The Manchu queue hairstyle of China’s Qing Dynasty and the intersection of ecology and ethnicity along the Tumen River will be the focus of two presentations in the Modern China Lecture Series as part of Asian Pacific Islander Desi American Heritage Month at Cal State San Bernardino.
Both presentations, which will be livestreamed on Zoom, are free and open to the public. No advance registration is required. The talks can be accessed at https://csusb.zoom.us/j/388207496.
At 10:30 a.m. Monday, April 25, Alexander Serrano, a graduate student of history, will present “The Manchu Queue: A Complex Symbol in Chinese Identity.” Serrano’s thesis project is on modern China with an emphasis on the Manchu queue hairstyle – a braided hairstyle that challenged ideas of bodily autonomy, masculinity and ethnicity – as a political and cultural symbol during the Qing Dynasty (1644-1911), and its significance in the early days of China’s Republican period.
Serrano, who has assisted in organizing the lecture series this semester, has served as an editor and author on the staff of the student-run history journal at CSUSB, History in the Making, which has won first prize two years in a row in the Gerald D. Nash Journal competition administered by the national office of the Phi Alpha Theta history honors society. After graduation, he will continue his studies in the East Asian Languages and Cultural Studies doctoral program at the University of California, Santa Barbara.

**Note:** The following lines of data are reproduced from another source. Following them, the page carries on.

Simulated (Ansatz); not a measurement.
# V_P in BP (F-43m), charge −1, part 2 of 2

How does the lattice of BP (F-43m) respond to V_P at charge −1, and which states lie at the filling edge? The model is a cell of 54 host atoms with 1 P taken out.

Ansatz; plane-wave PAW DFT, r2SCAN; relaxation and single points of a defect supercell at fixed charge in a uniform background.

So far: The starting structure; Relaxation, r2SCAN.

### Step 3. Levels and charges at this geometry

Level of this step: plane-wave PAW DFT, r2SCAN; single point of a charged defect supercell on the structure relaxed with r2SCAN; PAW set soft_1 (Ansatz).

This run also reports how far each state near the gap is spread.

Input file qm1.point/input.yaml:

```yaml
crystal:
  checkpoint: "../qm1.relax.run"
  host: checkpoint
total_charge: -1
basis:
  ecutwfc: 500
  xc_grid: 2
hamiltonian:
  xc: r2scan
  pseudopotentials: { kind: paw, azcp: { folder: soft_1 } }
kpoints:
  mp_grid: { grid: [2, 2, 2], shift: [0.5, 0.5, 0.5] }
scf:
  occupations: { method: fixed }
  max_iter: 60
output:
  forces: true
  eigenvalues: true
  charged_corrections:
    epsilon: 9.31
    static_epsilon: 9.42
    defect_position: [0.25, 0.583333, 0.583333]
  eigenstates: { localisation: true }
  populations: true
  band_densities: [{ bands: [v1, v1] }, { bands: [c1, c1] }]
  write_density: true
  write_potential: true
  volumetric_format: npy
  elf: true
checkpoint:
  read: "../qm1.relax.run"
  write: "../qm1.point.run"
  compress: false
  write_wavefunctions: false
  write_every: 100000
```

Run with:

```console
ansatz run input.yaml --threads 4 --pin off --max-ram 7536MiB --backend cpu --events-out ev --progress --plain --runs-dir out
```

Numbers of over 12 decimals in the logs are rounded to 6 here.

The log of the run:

At 10:30 a.m. Wednesday, April 27, June Hee Kwon, assistant professor of Asian studies at Cal State Sacramento, will present “Ethnic River: Borderland Ecology and Rice Farming Stories around the Tumen River.” The 34-mile Tumen River serves as part of the boundary between China, North Korea and Russia, described as an ethnic river that connotes the history of border crossing by settler migrants from the Korean peninsula to Northeast China. Kwon’s talk will examine how the ecology and ethnicity intersect in the narrative making of the Tumen River as an ethnic river – an ecological border that connects and demarcates between the Korean peninsula and Northeast China and a historical reminder of Korean Chinese ethnic marginality and ethnic survival through rice farming.
Kwon’s research and teaching focuses on migration and diaspora, borderland and development, gendered labor and class formation, ethnic/national conflict and reconciliation/redress, human suffering and memories, and humanitarianism and human rights. Her area of expertise spans contemporary Korea (North and South), China and Japan. Kwon’s forthcoming book, “Borderland Dreams: Korean Chinese Migration and Development in Yanbian, China,” will be published by Duke University Press.
The Modern China Lecture Series continues at 10:30 a.m. on May 4 with “Law and Racial Translation: Marriage Fraud Amendments, Gender-Based Violence, and Chinese American Woman,” presented by Lee Ann S. Wang, assistant professor in the departments of Asian American studies and social welfare at UCLA’s Luskin School of Public Affairs.
Details and updates can be found at the series homepage.
The Modern China Lecture Series was initiated to promote awareness of important issues related to China for those on the CSUSB campus and in the community. In the series of more than 60 lectures, workshops, film screenings and roundtable forums since January 2014, China scholars from UC San Diego, UC Riverside, the Claremont Colleges, UCLA, USC, UC Irvine, Columbia, Oxford and other institutions have visited the CSUSB campus to share their expertise and opinions.
Speakers in the series have included specialists in history, economics, political science, philosophy, finance, security studies, literature, anthropology and other fields.
The series cosponsors this year are the CSUSB Department of History, the History Club/Phi Alpha Theta, the College of Social and Behavioral Sciences, the Intellectual Life Fund, and the Jack H. Brown College of Business and Public Administration.